Asia’s insecure giant
So powerful has China become since its miraculous “rise,” so mighty has it grown since it began modernizing its military by injecting it with tens of billions of dollars annually, and so certain of the rectitude of its ways has it been that it launched a massive manhunt, involving more than 100 police officers and interrogating 873 suspects over 10 days, for — hold your breath — individuals suspected of “despoiling” the flag and symbols of the Chinese Communist Party (CCP) with ink-filled eggs. In the end, two arrest warrants were issued. In all, four flags were “despoiled,” police said yesterday, which “insulted” the national flag and “harmed the image of the party and the nation [in an attempt ] to damage our democratic [hum, sic] legal system,” in the words of Bo Xilai, Chongqing’s top CCP official.
Also yesterday, the Chinese Foreign Ministry maintained it was well within its rights to ban certain Web sites, especially those that refer to Taiwan and China as separate entities, discuss the Tibet issue or criticize the CCP. These include the BBC, Voice of America, as well as certain Hong Kong-based outlets.
Isn’t it ironic that a superpower that is so staunchly, unwaveringly and unflaggingly sure of the rightness of its positions on Taiwan and Tibet — not to mention the legitimacy of its government — fears it cannot allow its citizens to vent their anger by throwing a few eggs, or give them access certain types of information?
Of course, as anyone who has traveled to China and spoken to its people would know, the CCP’s plan is exactly that — to keep the population in the dark, to feed them lies, generation after generation, and to brainwash them to such a degree that otherwise educated and intelligent individuals, as a friend of mine related to me recently, cannot accept that Taiwan has its own currency, its own elected government or its own military.

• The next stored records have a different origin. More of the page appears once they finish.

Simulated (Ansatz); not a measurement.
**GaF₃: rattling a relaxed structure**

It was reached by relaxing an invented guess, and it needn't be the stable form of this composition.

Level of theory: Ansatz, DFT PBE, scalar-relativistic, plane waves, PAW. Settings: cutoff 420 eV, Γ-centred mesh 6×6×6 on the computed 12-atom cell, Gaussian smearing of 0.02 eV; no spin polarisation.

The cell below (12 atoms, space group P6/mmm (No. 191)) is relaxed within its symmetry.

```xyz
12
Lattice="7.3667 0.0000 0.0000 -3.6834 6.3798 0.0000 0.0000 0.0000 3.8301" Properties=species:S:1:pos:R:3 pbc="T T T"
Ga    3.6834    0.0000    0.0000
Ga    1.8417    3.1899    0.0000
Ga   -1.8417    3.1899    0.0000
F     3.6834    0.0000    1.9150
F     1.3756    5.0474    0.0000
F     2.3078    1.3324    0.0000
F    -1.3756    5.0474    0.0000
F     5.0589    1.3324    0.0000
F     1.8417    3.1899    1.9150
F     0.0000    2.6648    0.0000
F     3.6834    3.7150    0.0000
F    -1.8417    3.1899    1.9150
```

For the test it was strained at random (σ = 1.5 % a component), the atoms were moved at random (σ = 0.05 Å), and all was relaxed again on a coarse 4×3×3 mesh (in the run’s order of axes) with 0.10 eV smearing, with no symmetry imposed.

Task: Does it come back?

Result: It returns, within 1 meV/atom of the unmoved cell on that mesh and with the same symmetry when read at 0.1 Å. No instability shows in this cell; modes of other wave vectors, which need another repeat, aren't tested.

Try as it might, however, and police the Web and other media as strictly as it can, this is a battle that in the long run the CCP simply cannot win. As electronic media will continue to develops at a pace security agencies cannot compete with, and as the Chinese population becomes richer, travels more frequently and increasingly has the means to access information (Internet access, mobile phones, TVs), Chinese will realize there is a wide gap between the information they obtain at home and the reality out there.
Beijing has every reason to be insecure, because when they are confronted to reality, its arguments don’t float.